Functional Requirements

Requirements are owned by organizations or individuals. This section is a list of the requirements, who owns them, and what they mean.

Requirements List (Wish List)

This is an early wish list which may or may not be completely satisfied by the final product. It should be a good reference when making seemingly innocuous tradeoffs, however.

Owner

Requirement

Description

USDAFS,NURC

NetCDF / WRF IO support

We need read support for 4D NetCDF files. Each file will have multiple grids, named by constituent.

USDAFS

Contours

We need grids to be symbolized by contours. This does not mean that we want to create an intermediate feature then symbolize that. The contours should be generated on the fly from the raster data. Any intermediate features should be invisible and should not require external storage. However, saving the contours in a FeatureStore should be an option.

USDAFS,NURC

Wind Barbs

We need to symbolize a combination of two grids (each a scalar, representing the U and V components of the wind) as wind barbs. Again, this should not require the storage of an intermediate feature, although saving the feature should be optional. This representation should also accept wind magnitude and direction, if available.

USDAFS,NURC

Indexed Color in RasterSymbolizer

We need to be able to display rasters with an indexed color model from our WMS.

USDAFS,NURC

GeoTIFF Writer

This is just a handy interchange format to have. Everything reads it.

USDAFS

OGC 05-027r1 "GML World File"

Want to experiment with various image file formats in order to reduce storage requirements. Having the ability to read a GML world file associated with any image greatly simplifies this prospect.

USDAFS

3D Processing

Unrelated to our main project, but associated with nearly everything we do is the need to project a photograph (or IR image) onto the ground. (NOTE: High-oblique images are different than nadir images.) I have worked out the algorithms to do this, but actually doing it requires building up a 3D toolkit inside Geotools.

USDAFS

Satellite observation geometry

We'd like to be able to read MODIS L1B directly. I'd really like to have a model built into Geotools which understands the geometry of satellite observations. Such a module could georeference a scene much faster than our current method of just searching for the nearest neighbor in a 100x100 (ish) neighborhood. Preferably, I'd like MODIS support to be a "special case", so that when NPP arrives we can make it a slightly different special case.

NURC

Support for ND Grib Files.

Support for ND Grib Files is important for metereological models. We need to be able to perform subsetting using third dimension and time as well as paramereter both using the Coverage library, for local processing, and using the WCS, for data dissemination.

NURC

Support for HDF-EOS data sets.

Support for these data sets is importanto to manage data of the EOS Nasa mission which is comprised of the ouput of diferent sensors (MERIS,MODIS, etc....).

NURC

Better support for large data sets.

These aspect is relly important to use since we are not only interested in the implementation of an efficient ND WCS but we are also interested in havinf an efficient WMS with time series management. This is related with the management of side scan sonar images which are nothing more than real high resolution scans of the sea bottom (a few GB each!).

IRD

Heterogeneous database.

Creation of a GridCoverage2D object involves many steps. We need to store informations like categories, geographic bounding box (not all image formats contain this information), etc. in some catalog, and get Geotools to create a full GridCoverage2D object from those informations (not just finding the image).

ITC

Operation interface.

To promote algorithm reuse, standardized interfaces at multiple levels (pixel, grid, coverage) are needed, multi-band and multi-time imagery included. At the highest level it should be compatible with WPS.

Related pages

  • No labels

5 Comments

  1. David Zwiers comments in email :

    I briefly read over your plans, and one thing immediately came to
    mind. We tried so solve part of this puzzle last year for uDig
    (metadata). The question for me essentailly came down to what can you
    effectively display on a UI, and what can you ask a user to input.

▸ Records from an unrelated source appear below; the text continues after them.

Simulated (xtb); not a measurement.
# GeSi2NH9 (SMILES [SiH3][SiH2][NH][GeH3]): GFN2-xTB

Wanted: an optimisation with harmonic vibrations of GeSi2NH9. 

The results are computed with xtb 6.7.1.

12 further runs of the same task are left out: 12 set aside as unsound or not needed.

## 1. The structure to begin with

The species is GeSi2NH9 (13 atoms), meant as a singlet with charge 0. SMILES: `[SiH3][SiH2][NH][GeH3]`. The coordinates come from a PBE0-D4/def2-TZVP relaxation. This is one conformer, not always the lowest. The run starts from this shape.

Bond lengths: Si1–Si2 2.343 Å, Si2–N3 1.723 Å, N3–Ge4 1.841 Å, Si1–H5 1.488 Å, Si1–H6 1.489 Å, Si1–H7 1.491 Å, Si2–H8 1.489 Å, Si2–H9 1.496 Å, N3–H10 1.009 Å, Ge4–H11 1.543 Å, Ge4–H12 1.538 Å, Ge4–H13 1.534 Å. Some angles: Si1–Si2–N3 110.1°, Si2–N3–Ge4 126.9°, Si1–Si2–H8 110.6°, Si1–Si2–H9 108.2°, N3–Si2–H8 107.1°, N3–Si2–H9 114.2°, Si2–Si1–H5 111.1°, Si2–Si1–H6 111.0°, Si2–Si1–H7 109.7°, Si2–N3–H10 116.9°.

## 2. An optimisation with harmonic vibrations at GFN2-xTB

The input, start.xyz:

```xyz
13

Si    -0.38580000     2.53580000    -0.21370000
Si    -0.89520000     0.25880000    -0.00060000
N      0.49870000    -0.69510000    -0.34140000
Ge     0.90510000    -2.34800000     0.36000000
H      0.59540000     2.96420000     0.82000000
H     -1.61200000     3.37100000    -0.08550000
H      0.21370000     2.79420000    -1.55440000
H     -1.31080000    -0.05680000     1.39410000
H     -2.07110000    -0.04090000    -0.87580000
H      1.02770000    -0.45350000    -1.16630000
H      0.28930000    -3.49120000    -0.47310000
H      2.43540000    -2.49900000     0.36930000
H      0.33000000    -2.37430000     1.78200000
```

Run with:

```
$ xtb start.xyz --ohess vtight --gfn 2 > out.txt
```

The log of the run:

    I could be off base here too ... but I was thinking you may want to
    look at using the same construct for building a DS as representing a
    coverage.

    David

  2. I very much agree with at least some root construct for constructing both coverages and datastores. This could be at a very high level, but to some extent constructing each just takes one or more parameters.

  3. Actually, the current Coverage GeoAPI interfaces do supports n-dimensional coverage. There is no method in GeoAPI Coverage interface assuming a 2D coverage. All 'evaluate' method, as well as most methods like 'getCoordinateReferenceSystem', 'getEnvelope', etc. work with arbitrary dimension. They works on DirectPosition, Envelope, CoordinateReferenceSystem and GridGeometry objects, which don't need to be two-dimensional.

    GridCoverage2D is a particular implementation working on RenderedImage and Point2D objects. But this is particular to this implementation, not a constraint from GeoAPI interfaces.

  4. A GridCoverageProcessor performs arbitrary operations on a coverage. The operation may a "band select" (retaining only a subset of available bands), or a 2D slice in a n-D coverage. This is not really a GridCoverageExchange extension for big coverages, since GridCoverageExchange and GridCoverageProcessor target different goals. I suggest that GridCoverageExchange should be able to extract a 2D slice from a n-D coverage, at least when the slice fit the native layout of the underlying storage format. For more complex slice (like a transversal slice requerying interpolations in more than one "native" slice), it is not obvious if such operation should be handled at the I/O level (GridCoverageExchange) or at the processing level (GridCoverageProcessor), since they involve both.

    Comparing with J2SE world:

    • GridCoverageExchange is equivalent to javax.imageio.ImageReader/ImageWriter: it cans subsample an image at loading time, but not do anything complex like subsampling with interpolations.
    • GridCoverageProcessor is equivalent to javax.media.jai.JAI.create(...). It can performs complex operation on pre-created RenderedImage, like subsampling with interpolations. Note that "pre-created" RenderedImage doesn't need that the pixel values has been loaded (because of deferred execution), but from GridCoverageProcessor point of view, everything behave as if all pixel values were loaded; this is not processor's job to load them.
  5. I'm at a loss for how one can index a position in a Coverage where not all the axes are spatial. For instance, the getCoordinates() method of DirectPosition returns an array of doubles. How does one represent time with that?

    I agree it supports n-Dimensional spatial coverages, but I don't see how any of the axes of a coverage could be anything other than numeric. (e.g, can't be categorical, can't be absolute times (but could be duration from some known epoch)).